$f:X \to Y $ is continuous on $X$ and $(X, d_1) $ is compact. Then $f:X\to Y$ is uniformly continuous on $X$

$(X, d_1) $ and $(Y, d_2) $be two metric spaces.

$f:X \to Y $ is continuous on $X$ and $(X, d_1) $ is compact.

Claim: $f:X\to Y$ is uniformly continuous on $X$.

My attempt:

Suppose $f$ is not uniformly continuous.

Then, $\exists (x_n) \text { and } (y_n) $ two sequence of points in $X$ with $$d_1(x_n , y_n) \to 0$$ but $$d_2 (f(x_n) , f(y_n) ) \nrightarrow 0$$

Now, since $(X,d_1)$ is compact $(x_n) $has a convergent subsequence $(x_{n_{k}}) $ and suppose converges to $x$ in the space $(X, d_1) $.
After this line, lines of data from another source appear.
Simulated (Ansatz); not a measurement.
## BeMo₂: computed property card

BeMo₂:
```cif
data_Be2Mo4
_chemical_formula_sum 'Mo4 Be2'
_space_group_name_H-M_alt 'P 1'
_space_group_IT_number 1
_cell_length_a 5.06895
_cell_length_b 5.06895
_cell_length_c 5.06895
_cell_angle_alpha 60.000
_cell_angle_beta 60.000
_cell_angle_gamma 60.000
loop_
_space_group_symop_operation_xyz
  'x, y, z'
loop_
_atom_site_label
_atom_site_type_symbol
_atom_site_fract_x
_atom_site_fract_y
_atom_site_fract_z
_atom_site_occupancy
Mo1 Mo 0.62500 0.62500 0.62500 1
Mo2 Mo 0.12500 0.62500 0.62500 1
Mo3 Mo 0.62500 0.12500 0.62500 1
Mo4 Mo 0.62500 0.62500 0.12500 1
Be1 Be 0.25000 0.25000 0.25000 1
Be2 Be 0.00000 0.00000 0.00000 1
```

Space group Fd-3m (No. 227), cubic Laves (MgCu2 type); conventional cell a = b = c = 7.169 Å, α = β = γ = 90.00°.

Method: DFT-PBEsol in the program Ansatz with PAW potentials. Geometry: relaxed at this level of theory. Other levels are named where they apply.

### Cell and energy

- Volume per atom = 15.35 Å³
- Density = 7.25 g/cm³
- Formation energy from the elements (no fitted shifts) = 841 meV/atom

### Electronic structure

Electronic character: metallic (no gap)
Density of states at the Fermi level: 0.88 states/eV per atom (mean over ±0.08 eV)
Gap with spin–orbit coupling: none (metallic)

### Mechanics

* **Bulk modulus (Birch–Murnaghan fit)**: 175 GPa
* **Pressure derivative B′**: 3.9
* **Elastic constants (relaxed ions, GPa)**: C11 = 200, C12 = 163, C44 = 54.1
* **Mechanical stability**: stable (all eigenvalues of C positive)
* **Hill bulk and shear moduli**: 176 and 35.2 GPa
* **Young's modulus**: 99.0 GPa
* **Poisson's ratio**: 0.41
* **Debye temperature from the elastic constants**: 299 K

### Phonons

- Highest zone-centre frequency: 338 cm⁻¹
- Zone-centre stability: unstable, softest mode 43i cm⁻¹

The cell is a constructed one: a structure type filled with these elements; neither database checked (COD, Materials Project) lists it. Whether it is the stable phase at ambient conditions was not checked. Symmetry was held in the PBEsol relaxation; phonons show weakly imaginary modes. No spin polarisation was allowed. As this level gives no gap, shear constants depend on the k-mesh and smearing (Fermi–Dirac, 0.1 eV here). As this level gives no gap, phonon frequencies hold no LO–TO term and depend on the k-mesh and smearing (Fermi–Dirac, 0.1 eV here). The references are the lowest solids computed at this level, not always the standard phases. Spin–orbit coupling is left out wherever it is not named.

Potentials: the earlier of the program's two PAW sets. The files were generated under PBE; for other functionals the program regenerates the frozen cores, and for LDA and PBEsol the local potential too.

Then, for the increasing sequence $(n_k) \subset {\mathbb{N}}$,

\begin{align}d_1(y_{n_k}, x) &\le d_1(y_{n_k}, x_{n_k})+ d_1(x_{n_k}, x)\\ &\rightarrow 0 [ k \to \infty]\end{align}

Hence, $(x_{n_k}) \text { and } (y_{n_k})$ be two sequence in $X$ and both converges to $x$ in $(X, d_1) $

Since,$f$ is continuous at $x\in X$, $f(x_{n_k}) \rightarrow f(x) \leftarrow f(y_{n_k})$

Hence, $d_2(f(x_{n_k}), f(y_{n_k})\to 0$

Now, choosing the positive integer $ n =n_k $ then there doesn't exists any $\epsilon >0 $ and $k>n$ such that $d_2(f(x_{k}), f(y_{k}))\ge \epsilon > 0$

Hence, it is a contradiction.

Is the proof correct?

Is there any logical mistake?

Please add some details to clarify more. Thanks.

Solution 1:

Looking into the proof, it looks correct. I would expand a bit the triangle inequality that allows you to say $d_2(x_{n_k}, y_{n_k}) \rightarrow 0$.

Just a side note. What you are exploiting is actually sequential compactness, which is equivalent to compactness (the open cover definition) in metric spaces: I would justify a bit this passage.